Kdb5_util Load Eating Disk Space?

Monica Lau mllau2002 at yahoo.com
Thu Mar 27 21:17:39 EST 2003


Hi all,
I sent out an email a few weeks ago in regards to the database propagation eating up the disk space in the slave kdc (please see the email below for details).  I tried the latest 1.2.7 Kerberos binaries, but the problem still exists.  After some debugging and tracing, I realized that the kpropd process actually calls "kdb5_util load"  The load function is implemented in the "dump.c" file under the src/kadmin/dbutil directory.  So, after some more debugging with the "load_db" function, I believe the problem lies with the "krb5_db_rename()" function on ~line 2366.  I'm not familiar with the code base, so I don't understand what this function is doing.  All I know is that it causes the disk space to go up by about 4K bytes for every 2-3 kdb5_util loads.  This causes a problem with our systems because after so many propagations, the slave kdc's disk space fills up and crashes.  Does anyone have any clues about this issue?  Is there a website that I can report this bug?  
Thanks,
Monica
 
 Monica Lau <mllau2002 at yahoo.com> wrote:
Hi all,

I have a master kdc and a slave kdc.  In the master kdc, I run a script that executes kprop to propagate the database to the slave every 2 seconds (for testing purposes).  On the slave kdc, I run the "df" command periodically.  I noticed that the disk space percentage usage climbs up slowly.  Eventually, it goes up to 100%, and my slave machine crashes.  I don't understand how/why kprop could cause the disk space in the slave machine to go up because the master database is always the same size.  If I stop the propagation, the disk space in the slave doesn't go down, until I reboot the machine.  

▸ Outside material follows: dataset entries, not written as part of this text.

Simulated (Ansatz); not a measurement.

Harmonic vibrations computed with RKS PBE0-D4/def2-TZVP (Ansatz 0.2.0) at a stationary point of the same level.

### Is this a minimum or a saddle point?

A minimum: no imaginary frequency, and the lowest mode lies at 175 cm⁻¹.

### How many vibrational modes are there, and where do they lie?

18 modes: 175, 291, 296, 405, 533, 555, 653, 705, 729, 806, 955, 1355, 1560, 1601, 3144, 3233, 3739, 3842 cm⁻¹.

This is sample output from the "df" command:

Filesystem           1k-blocks      Used Available Use% Mounted on
/dev/mtdblock3           14976     13436      1540  90% /

This is sample output from the "mount" command:

/dev/mtdblock3 on / type jffs2 (rw)
/proc on /proc type proc (rw)
none on /dev/pts type devpts (rw)
/dev/ram1 on /tmp type ramfs (rw)
/dev/ram2 on /var type ramfs (rw)

Perhaps, this is a different problem that doesn't have anything to do with kprop, but I only see this happening when I run the kprop script.  Does anyone have any clues about this strange problem?  I'm not familiar with how the kprop process works.  If someone can give me a general overview of the process that occurs when the master database is propagated to the slave kdc, that would be tremenously helpful.  Thanks for your time and help.